Calibrating temperature and heavy-electron behaviour.
A young physicist's exchange between two groups, one theoretical and one experimental, was a crucial facet of work that has shed new light on the behaviour of a group of superconducting materials, the heavy-electron compounds. Superconductivity is a valuable property that describes the phenomenon of having no electrical resistance, without which electrons — and so electric current — can flow freely within a material for extensive time periods without any energy being lost as heat. The problem is that all known superconductors only exhibit this behaviour at very low temperatures, which makes them impractial for many potential applications.
“Forget about equations for a minute and just try to describe a picture. Yi-feng Yang”
Heavy-electron materials — such as alloys containing cerium and ytterbium — display unusual, temperature-dependent behaviour that results from the interaction between electron spins of atoms on a chemically ordered lattice. As the temperature drops, the electrons first gain mass, and then, just above absolute zero, become magnetic and/or superconducting. David Pines, a theoretical physicist at the University of California, Davis, his postdoctoral fellow Yi-feng Yang, currently a visiting scientist at Los Alamos National Laboratory in New Mexico, and their co-authors have discovered a way to calculate the temperature scale that governs the emergence of heavy-electron behaviour.
“Determining this scale is important because it is the first step towards understanding the fundamental physics behind this behaviour,” says Yang. He and Pines had shown previously that, for these materials, there is a temperature, T*, above which the lattice of localized electrons behave individually and below which the electrons behave collectively. Now, they and their colleagues have come up with a simple equation for calculating T* (see page 611). Because T* sets the scale for superconductivity in these materials, this breakthrough may one day help with the design of new superconducting materials that function at higher, more practical temperatures.
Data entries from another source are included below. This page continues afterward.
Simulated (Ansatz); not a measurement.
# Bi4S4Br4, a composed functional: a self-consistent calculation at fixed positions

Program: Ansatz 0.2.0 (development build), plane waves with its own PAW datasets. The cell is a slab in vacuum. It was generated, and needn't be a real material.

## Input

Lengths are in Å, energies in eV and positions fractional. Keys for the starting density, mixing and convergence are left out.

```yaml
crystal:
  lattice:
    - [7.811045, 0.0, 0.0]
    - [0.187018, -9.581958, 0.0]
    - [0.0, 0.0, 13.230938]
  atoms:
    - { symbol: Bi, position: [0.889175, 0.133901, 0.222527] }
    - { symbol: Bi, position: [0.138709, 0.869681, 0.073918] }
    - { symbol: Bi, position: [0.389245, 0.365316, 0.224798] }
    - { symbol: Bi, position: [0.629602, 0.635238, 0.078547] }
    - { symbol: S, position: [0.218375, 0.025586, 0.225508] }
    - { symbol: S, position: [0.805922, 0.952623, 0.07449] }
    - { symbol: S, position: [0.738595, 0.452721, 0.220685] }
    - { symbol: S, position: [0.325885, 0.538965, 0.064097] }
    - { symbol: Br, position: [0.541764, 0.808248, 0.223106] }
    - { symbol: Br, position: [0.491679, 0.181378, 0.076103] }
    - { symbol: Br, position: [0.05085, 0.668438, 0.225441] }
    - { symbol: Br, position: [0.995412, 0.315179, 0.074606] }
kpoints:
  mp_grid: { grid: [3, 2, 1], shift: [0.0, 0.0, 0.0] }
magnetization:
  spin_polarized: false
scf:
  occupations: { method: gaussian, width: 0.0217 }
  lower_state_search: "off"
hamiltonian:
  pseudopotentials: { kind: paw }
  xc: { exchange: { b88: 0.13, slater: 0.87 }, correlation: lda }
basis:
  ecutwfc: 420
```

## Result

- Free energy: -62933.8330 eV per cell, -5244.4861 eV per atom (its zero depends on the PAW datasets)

Their equation applies to a number of heavy-electron materials with very different low-temperature properties. Pines credits the breakthrough to Yang's ability to work in the experimental as well as the theoretical sphere. An Institute for Complex Adaptive Matter (ICAM) fellowship provided him with the funds to travel between Pines's lab and one of the world's top experimental teams for heavy-electron materials — Joe Thompson's group at Los Alamos.
Yang admits that jumping into the middle of a bunch of experimental physicists was difficult and, at times, frustrating, but he managed to climb the steep learning curve. He examined more than 30 years' worth of experimental data on the heavy-electron materials before attempting to come up with an equation that would describe their behaviours at low temperatures. And, with the help of daily conversations and observations among the experimentalists, he eventually came to the solution for T*.
“It is so easy for a young, gifted theorist to get caught up in trying to invent new mathematical models without having a sense of whether these relate to experiments,” says Pines. “Yi-feng began by thinking about a phenomenological description of what was going on, rather than rushing to what would have almost certainly proved to be an inadequate calculation.”
The experimentalists, Yang says, provided a new perspective. “At times I used to think about everything in a very theoretical way and derive some equations,” he says. “But that's not how they think about it. Experimental physicists have a picture in their head of what is going on and they do experiments to try to add to that picture. I learned a lot from this way of thinking — forget about equations for a minute and just try to describe a picture.”
Pines says that this marriage of theory and experiment is the only way to make progress on frontier problems such as emerging behaviours in new classes of materials. An experimentalist might make an off-hand comment such as, “Oh yeah, there is that funny result I saw that didn't quite fit what we were expecting,” he says, and that might be the signature of an emerging behaviour that a theorist can seize upon.
Both feel that Yang has found his calling in bridging experimental and theoretical work on the heavy-electron compounds — a class of materials whose mysterious properties have put them in the spotlight of superconductor research. In the drive to ultimately design superconducting materials that work near room temperature, says Pines, “the heavy-electron materials come front and centre”.